Uncle Earl – Younger than that now
“This job is our lifestyle, it’s our friendship, it’s what we do,” says Andreassen. “And interestingly enough, I think that one of the things that’s happened now is we’ve been together long enough for this to be one of the more constant things in each of our lives. We’ve each had love relationships that have started and/or ended in the course of this band, we’ve seen each other move to new places and start and end other projects, and cut our hair, and grow our hair. This band is up there in the pantheon with your family and things you can’t get rid of.”
Perhaps this closeness has something to do with being an all-female group, but Gellert (yes, she says, she was a women’s studies major) gets tired of the “all-girl” gimmick. It’s an easy description of who they are, but hardly useful in describing their music. “I’m frustrated that we have to be an all-girl string band. It’s always frustrating to me to have things put in gendered terms about the way we play music.”
Andreassen’s issue is more with genre than gender. “I’m less frustrated being characterized as ‘all female,'” she says. “I’m more frustrated by being characterized as ‘bluegrass.’ I think it’s at least accurate that we’re all females, and I cannot believe how many articles and posters and flyers and even the radio dude in London will constantly talk about us as a bluegrass group. If people are going to call us a bluegrass group, we are the worst bluegrass group that ever existed.”
And so it is fitting that they met their new producer at Merlefest, which is not quite a bluegrass festival. “Just before the Saturday night jam,” John Paul Jones says, “I went into the green room and there was a little trio of fiddlers playing there. It was Bruce Molsky, Darol Anger, and Rayna. It was just mesmerizing.” Jones met the rest of Uncle Earl in Colorado at the Rockygrass festival, where they invited him and Chris Thile to their show at a local bar. The two ended up jamming with the band all night on their mandolins. Jones now plays a fiddle Gellert helped him pick out. “I’ve got the bug, I suppose,” he says.
Uncle Earl first asked Thile to produce, but he was too busy. So they figured, “We’ll just ask John Paul Jones!” Groves recalls. “I said it in jest, and then all of the sudden everyone turned to me very seriously and said, ‘That’s a good idea.’ We just knew that we really liked him and he was really funny and had a great spirit.”

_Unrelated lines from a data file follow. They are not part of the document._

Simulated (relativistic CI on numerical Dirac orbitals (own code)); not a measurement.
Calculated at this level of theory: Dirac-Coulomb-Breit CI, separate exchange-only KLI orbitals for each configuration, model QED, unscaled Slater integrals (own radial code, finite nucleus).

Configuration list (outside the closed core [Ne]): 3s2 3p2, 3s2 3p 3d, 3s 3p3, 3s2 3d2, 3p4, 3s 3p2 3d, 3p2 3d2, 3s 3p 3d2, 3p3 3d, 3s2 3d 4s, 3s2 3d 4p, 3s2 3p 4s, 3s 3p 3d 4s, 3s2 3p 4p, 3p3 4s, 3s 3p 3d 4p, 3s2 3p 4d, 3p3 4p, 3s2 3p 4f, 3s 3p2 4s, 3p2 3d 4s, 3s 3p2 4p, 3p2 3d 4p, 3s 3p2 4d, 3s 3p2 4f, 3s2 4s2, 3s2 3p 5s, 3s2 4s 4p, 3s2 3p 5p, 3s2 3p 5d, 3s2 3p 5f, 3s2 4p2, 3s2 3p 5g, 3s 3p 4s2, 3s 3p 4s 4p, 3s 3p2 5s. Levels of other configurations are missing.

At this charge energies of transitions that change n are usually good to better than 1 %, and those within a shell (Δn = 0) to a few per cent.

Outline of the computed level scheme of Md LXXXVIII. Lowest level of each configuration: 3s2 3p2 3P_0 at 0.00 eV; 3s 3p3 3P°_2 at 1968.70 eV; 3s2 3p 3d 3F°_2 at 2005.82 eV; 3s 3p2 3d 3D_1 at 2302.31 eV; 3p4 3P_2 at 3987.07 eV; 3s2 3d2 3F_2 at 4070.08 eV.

When Gellert e-mailed him about producing, he’d just bought She Waits For Night and was charmed by the spontaneity and joy of the band’s music. Jones and Uncle Earl spent a month in their friend Bela Fleck’s Nashville home and in a residential studio outside the city. “We set all the players up in a circle in a nice big room,” says Jones, “And the music just came. It came and came and came.” He concedes it’s one of the best times he’s ever had producing: “We laughed for a month.”
On the new disc, the group’s signature fiddle tunes and old-time romps and ballads are accompanied by shape-note singing, a bluegrass tune, blues, Scotch-Irish ballads, and more original writing than on the first album. There’s a closeness and warmth to the sound that goes beyond She Waits For Night.
The band sees Waterloo, Tennessee (the title remains as mysterious as the group’s name) as a somewhat more advanced version of their debut. “We’re taking some of the same ideas and just approaching them in a more mature way,” says Andreassen, “and with a little bit more time and a little more confidence.”
New songs evolved from the ethic of collaboration that brought the group together in the beginning. “One True”, for example, began as a late-night, alcohol-infused fiddle jam at the Appalachian String Band Music Festival in Clifftop, West Virginia. “We had been talking about the four chord — like, ‘how cool is the four chord?’ — and gave ourselves an exercise to write a song that started with a four chord,” Andreassen recalls. Washburn composed part of the rambling, “crooked” melody — it repeats every six beats, then goes to an eight-beat chorus. Later, when Andreassen decided to add lyrics, no one remembered the song or how it came to be. But she had proof on a minidisc recorder, so they revived it.
In music as in life, Uncle Earl is by all accounts a committee. One person brings a song to the band, but everyone has a hand in composing and arranging. For a medley of “Buonaparte” and “Bony On The Isle Of St. Helena”, Andreassen collected musical material about Napoleon from a variety of sources, one of which was The Social Harp shape note songbook. “We were rearranging in our pop-string-band kind of way,” says Groves, “and we all got excited about the idea of actually singing the parts at the beginning of the song. We’re nerds.”